Spell checking your queries has been a part of the search experience for a while. Auto-correcting your spelling mistakes is almost expected nowadays. Recently Bing gave a sneak peak of what goes into making a great spell checking engine and how it makes search feel like magic to its users.
In a recent post, Dr. Jim Kleban, Bing R&D Program Manager explained that Bing’s Speller processes tens of millions of data points that are mined from search queries, clickstream data, user actions and indexed web pages when it tried to guess what you’re typing into Bing. Processing all those millions of data points and correcting misspellings or entire queries needs to happen in microseconds to be able to pass the new query to the actual search engine.
According to Bing’s data, their speller processes “tens of thousands” of queries every second and algorithmically processes and returns the corrections within “tens of milliseconds.”

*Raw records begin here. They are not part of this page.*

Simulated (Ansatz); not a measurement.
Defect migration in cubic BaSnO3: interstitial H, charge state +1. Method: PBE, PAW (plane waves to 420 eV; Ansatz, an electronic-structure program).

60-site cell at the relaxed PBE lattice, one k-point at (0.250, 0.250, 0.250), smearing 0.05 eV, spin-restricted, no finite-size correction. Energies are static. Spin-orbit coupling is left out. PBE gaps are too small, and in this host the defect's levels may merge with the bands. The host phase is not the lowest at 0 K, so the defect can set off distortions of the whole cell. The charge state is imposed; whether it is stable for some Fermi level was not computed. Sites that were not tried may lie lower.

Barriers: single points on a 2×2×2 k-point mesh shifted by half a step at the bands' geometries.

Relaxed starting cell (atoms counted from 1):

When attempting to unravel the mystery of a misspelling, Bing’s speller works context clues in the query. Using data models, an algorithm attempts to look at all the words in a search query to figure out what the misspelled word should be.
Bing’s algorithm also takes into account edit distance, what Kleban describes as the difference of individual letters of two distinct search queries. In its most common form, edit distance spelling errors occur when searchers attempt to type a word phonetically, as if they were pronouncing it.
For example: [nickteen withdraw]
Kleban explains that the misspelling of “nickteen” might actually be two words, “Nick” and “Teen”, possibly referring to the kids’ TV network and its mid-afternoon programming geared toward teenagers. However, the use of the word “withdraw” – with help from a quick peek at Bing query logs – provides better context that the misspelled word might actually be nicotine.
But spelling correction doesn’t stop with misspelled words. Often, Bing explains, each word in a query is spelled correctly, but the actual word’s context is incorrect.
For example: [how can you sea if money is reel]
In this example, Bing’s speller needs to understand the difference between “sea” and “see” and “reel” and “real.” As depicted in the screen shots, there is clearly a big difference in results if the misused words are not corrected.
Kleban explains staying current with new words and trends is vital to Bing’s spell checking. Internet memes, names of people or companies popularized by news headlines and even new slang words or other regional vernacular all have to be accounted for.
Frankly, unless you grew up just south of the Han River, who really knew how to spell Gangnam when the video first dropped? Yet searchers fully expect their engines to work magic and simply find what they want.